Master Iain Armstrong training Sum Chien at the Nam Yang Kung Fu Retreat, Thailand in 2017 – 36 years after the story began. The secret of real Chinese kung fu training is not to give up.

This short, superficially simple routine is the core training exercise of not only Southern Shaolin kung fu but also many styles of karate.  It must be one of the most widely practised yet least understood martial arts exercises and is still shrouded in mystery.  Here I describe how, over the last three decades, the mystery has unfolded to me personally\

Kung Fu training. Author Master Iain Armstrong on the flat roof of the old Nam Yang Pugilistic Association headquarters in Lorong 6, Geylang, Singapore in 1989.

Kung Fu Training: Laying the Foundations

When, as a teenager, I made the decision to commit myself to kung fu training I was buying into a dream.  A dream of ancient Masters who could tame bandits with a glance, of monasteries nestled in mist shrouded mountains, of Shaolin monks who could crack granite with their bare hands and of handsome, sharply suited, oriental hitmen who could kill with the lightest touch, leaving not a trace.  I didn’t really take up kung fu because I needed to learn to fight.  I knew that I needed to get better at fighting but I already had more experience than most people will gather in a lifetime.  The reality, however, is not quite what you might expect.  Cracking heads into damp grey pavements and ramming faces into dusty shop windows on cold, starlit nights is certainly exciting but it hardly counts as living the dream.  As a famous kung fu Master would say to me many years later ‘if you take a bus, you need to know when to get off’.  I always remember that quote!  To me, kung fu meant magical herbs, golden Buddhas, deep meditations, conversations with spirits and a whole world of untapped opportunity.  It was the stop where I wanted to get off the bus.

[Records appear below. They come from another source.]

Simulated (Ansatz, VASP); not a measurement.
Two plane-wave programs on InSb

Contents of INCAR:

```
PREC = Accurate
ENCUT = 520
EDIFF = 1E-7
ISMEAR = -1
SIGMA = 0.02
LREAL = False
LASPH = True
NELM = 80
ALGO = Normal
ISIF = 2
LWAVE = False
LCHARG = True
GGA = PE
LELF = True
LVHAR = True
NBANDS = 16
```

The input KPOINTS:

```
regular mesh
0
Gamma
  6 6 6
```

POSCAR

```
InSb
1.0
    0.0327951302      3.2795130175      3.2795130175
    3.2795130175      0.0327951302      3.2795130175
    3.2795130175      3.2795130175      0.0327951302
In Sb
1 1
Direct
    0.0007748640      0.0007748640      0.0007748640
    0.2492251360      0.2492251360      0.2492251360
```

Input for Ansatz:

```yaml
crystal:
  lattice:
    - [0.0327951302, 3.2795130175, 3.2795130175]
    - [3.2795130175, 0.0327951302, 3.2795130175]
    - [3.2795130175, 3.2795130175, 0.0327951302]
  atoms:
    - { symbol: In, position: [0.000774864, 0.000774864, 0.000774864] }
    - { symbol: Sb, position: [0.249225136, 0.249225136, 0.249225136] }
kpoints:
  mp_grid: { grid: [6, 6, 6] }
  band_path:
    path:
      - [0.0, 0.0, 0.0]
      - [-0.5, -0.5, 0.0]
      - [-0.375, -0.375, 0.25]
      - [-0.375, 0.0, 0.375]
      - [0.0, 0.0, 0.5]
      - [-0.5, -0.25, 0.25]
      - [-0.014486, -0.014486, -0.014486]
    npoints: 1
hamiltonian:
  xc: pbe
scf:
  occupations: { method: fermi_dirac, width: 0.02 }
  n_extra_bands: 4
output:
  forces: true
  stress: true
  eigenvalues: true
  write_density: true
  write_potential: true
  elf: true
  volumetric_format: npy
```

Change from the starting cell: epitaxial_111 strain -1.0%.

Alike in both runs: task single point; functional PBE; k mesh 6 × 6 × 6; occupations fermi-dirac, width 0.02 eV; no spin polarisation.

Thirty-two years later I am still on that same kung fu journey and I have not been disappointed on a single count.  The path is not an easy one.  My kung fu training started with a great deal of sweaty, painful physical work and progressed through a complete dismantling of my old self to build the new one.  Along the way I have watched spirit possession, lived amongst secret societies and cracked bricks with my fingertips.  I even had a face off with a god who guards the gates of hell in an incense scented Singapore backstreet, right in the middle of the red-light district!  In the end, I have simply confirmed what I knew in my heart right from the outset: kung fu is a way to free the spirit from itself imposed chains, to live a better life and to unlock the full human potential.  It sounds great, but nothing comes without a price.  The Chinese words ‘kung fu’ translate more or less as ‘a man hard at work over a long time’.  If you want to unlock the full power of kung fu, it is not going to be easy: you are going to have to work, you are going to have to sacrifice and you are going to have to suffer – over a long time.  There really is no such thing as a free lunch.

My teacher, Master Tan, who is a direct line descendent of the Southern Shaolin tradition, was always careful to point out that there are many routes to the top and that no way is the only way.  The way we took was the one which is practised in the Southern part of Fukien province, know as Min Nam – South of the Min river.  Although the exact location of the Southern Shaolin Temple, (the one which was burned to the ground by the Ching army and thus inspired the greatest martial arts legend), is still a point of controversy it is accepted that it indeed lay within this ‘Min Nam’ area.  So it is fair to assume that the martial arts of this area – which are very unique in character – are the closest that remain to those of the legendary temple and its immortal warrior monks.  Although these arts have diverged into a number of different branches, they are linked together by the fact that they almost all centre their training around a short and superficially simple training routine called ‘Sum Chien’ meaning ‘three wars’ or ‘three battles’.  So for us, the hard work started with ‘Sum Chien’.  It has never finished.

Grand Master Tan Soh Tin with Master Iain Armstrong in England whilst taking a break from Kung Fu training in 1995.

I was told, from the outset, that Sum Chien was the key to our art.  Within it lay the true essence of the art and indeed if I was to master Sum Chien I would have mastered ninety percent of the art.  I didn’t understand.  So I just knuckled down and practised.  In all of the battles that we had back on the London streets, it had been a pretty good rule of thumb that the biggest, strongest most aggressive men had the advantage.  Kung fu Masters were different and that fascinated me.  Master Tan and his colleagues were mostly old, quiet, inoffensive and not at all physically imposing – at least in comparison to what I was used to.  And yet their skills could beat brute force.  I remember a time when I was still a very junior student and Master Tan asked me to punch him so that he could demonstrate how to bounce back the energy of a punch.  Being wary of the old Master I threw a very controlled punch towards him so as to be sure not to hurt him.  He gave me that withering look which I was soon to get used to.  ‘Iain, that was not a punch!  Don’t treat me like a fool, throw me a real punch.’  I had boxed for a few years and so as not to hack him off any more, snapped out a sharp left jab.  He caught it on his shoulder, rolled back with it until it ran out of energy, then flicked the energy that he had absorbed back down my extended arm to tip me off balance.  More than any other single incident, this is what sold it to me.  This was why I knuckled down and practised.  I had seen what was out there and I wanted a piece of it.  If that meant practising Sum Chien all day so be it.  Well, to a large extent it did mean practising sum chien all day!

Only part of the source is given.